[2007; R-2013 | Keywords: Business, Operations, Mergers, Acquisitions, Retirement Plans]
Business mergers and acquisitions are a way of life in today’s economic environment. From phone companies and banks, to equipment manufacturers and dealerships, business mergers and acquisitions will continue to make news in the business world for many years to come.
Steps Involved in a Merger or Acquisition
The merger and acquisition process involves several critical steps. In an April 2005 Retailer article titled, “Becoming a Multi-Location Business,” Andy Goodman outlined six steps involved in a merger or acquisition.
- Establishing a dialog with the owner(s) of the business you would like to merge with or purchase.
- Understanding the manufacturer contracts that may be involved.
- Valuing your business and the business you want to acquire.
- The deal itself (letter of intent, confidentiality agreement, purchase agreement and closing).
- Employee issues.
- Determining management of the new multi-location business.
Step number five, employee issues, involves analyzing the benefit and retirement plans provided to employees of the new organization. According to R. David Wentz, CEO, Tax Favored Benefits, Inc., “Conducting a compliance review for each plan of the seller, purchaser or merging companies is a critical part of the merger/acquisition process.” The compliance review compares the plan design, provisions, objectives, investments, administration, communication, education, contribution amounts, and other costs for the seller, purchaser or merging companies.

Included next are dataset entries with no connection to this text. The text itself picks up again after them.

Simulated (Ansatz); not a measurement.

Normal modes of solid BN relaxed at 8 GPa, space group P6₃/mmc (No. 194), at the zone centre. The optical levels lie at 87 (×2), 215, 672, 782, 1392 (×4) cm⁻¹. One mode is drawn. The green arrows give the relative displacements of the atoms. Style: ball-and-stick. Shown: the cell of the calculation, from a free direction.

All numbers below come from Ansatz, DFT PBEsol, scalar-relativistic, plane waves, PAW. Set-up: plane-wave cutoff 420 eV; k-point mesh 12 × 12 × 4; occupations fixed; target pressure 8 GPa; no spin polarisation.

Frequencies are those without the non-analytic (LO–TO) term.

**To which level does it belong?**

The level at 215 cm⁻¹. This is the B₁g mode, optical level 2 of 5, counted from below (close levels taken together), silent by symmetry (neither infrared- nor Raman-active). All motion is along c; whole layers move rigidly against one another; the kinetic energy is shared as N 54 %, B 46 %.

Wentz recommends conducting this review early in the process. “Do not delay consideration of the retirement plan(s) until the very last minute,” he stressed. “When the deal looks good with the manufacturer, you have your financing arranged, and are gathering data, it’s a good time to review the benefit information so you understand whether or not you have any liability before signing the final deal.”
“When we merged our businesses, we all had different benefit plans and Tax Favored Benefits helped us come up with a plan that met most of our employee needs,” stressed Mike Kongs, of Oregon Trail Equipment, with five locations in Nebraska and Kansas. “They made sure we met all of the rules and regulations necessary to keep our new plan legal.”
“It is important to determine the effects on retirement plans if the successor company is considered to be a ‘controlled group’ or ‘affiliated service group.’ If this is the case, similar plan provisions may need to apply to all employees,” explained Wentz. On the other hand, if the successor plan is considered to be a ‘plan merger,’ he feels it is important to determine what plan provisions must be retained under the I.R.S. anti-cut back doctrine.
Methods to Consider
Wentz and his staff at Tax Favored Benefits, Inc. consider several methods when reviewing retirement plans for businesses involved with a merger or acquisition. Following is a brief look at these methods:
If the new owner does have an existing plan, merge the seller’s plan into the buyer’s existing plan. (Whatever option is chosen, a restatement of the existing plan must be titled to comply with the GUST amendments and changes caused by the EGTRRA tax law.)
If the new owner does have an existing plan, merge the seller’s plan and buyer’s plan into a common plan with new provisions that also meet the “anti-cut back” requirements.
Terminate the plan and distribute all assets to plan participants. Every participant would be considered 100 percent vested no matter how many years of employment. Note: This method could result in some valued employees deciding to leave the new entry.
If the new owner does not have an existing retirement plan and the selling employer does, have the new owner retain the existing plan and the new corporation act as the new plan sponsor. The existing plan’s vesting schedule would remain in place and there would be no distribution unless an employee terminated employment, in which case the distribution would be subject to the existing vesting schedule.
If the new owner does not have an existing retirement plan and the selling employer does, terminate the existing plan, distribute all assets, and have the corporation establish a new plan. Note: This could also result in valued employees leaving.
“Once the compliance review is completed, we make recommendations as to what the business should do based on their objectives,” said Wentz. Once the best method is determined, he added that it is important to establish the “final” successor retirement plan(s). This involves completing and signing the appropriate plan documents, corporate resolutions, administrative agreement, investment agreements and tax filings to establish the successor retirement plan(s).
“We have a knowledgeable service representative explain and enroll the successor plan with plan participants at each and every location as soon as possible,” stressed Wentz. “We feel it’s important to visit all of the locations and to provide a high level of service for all participants.”
“Tax Favored Benefit’s quality staff focuses in specific areas, which allows individuals to become professionals within that group. As we merged our plans, they were consistently looking for ways to benefit not only our business, but, most importantly, our employees,” stressed Curt Lang with Tri-County Implement in DeWitt, Iowa and Broshar Implement in Kanawha and Woolstock, Iowa.
He added, “They offer us top shelf customer service with a quick response time to any question or issue. Our customers expect prompt/courteous service when they have an issue with one of our products, and I expect nothing less of a vendor/service provider when it comes to dealing with issues that affect our employees. Tax Favored Benefits does just that.”
“I appreciate Tax Favored Benefit’s personal attention and detailed approach to business. Whenever I have a question, they get back to me in a timely manner,” added Erv Eisenmenger of West Point Implement in West Point and Columbus, Neb. and Mo. Valley Implement in Missouri Valley, Iowa. “They also have knowledge of the farm equipment business, so they know what we’re all about.”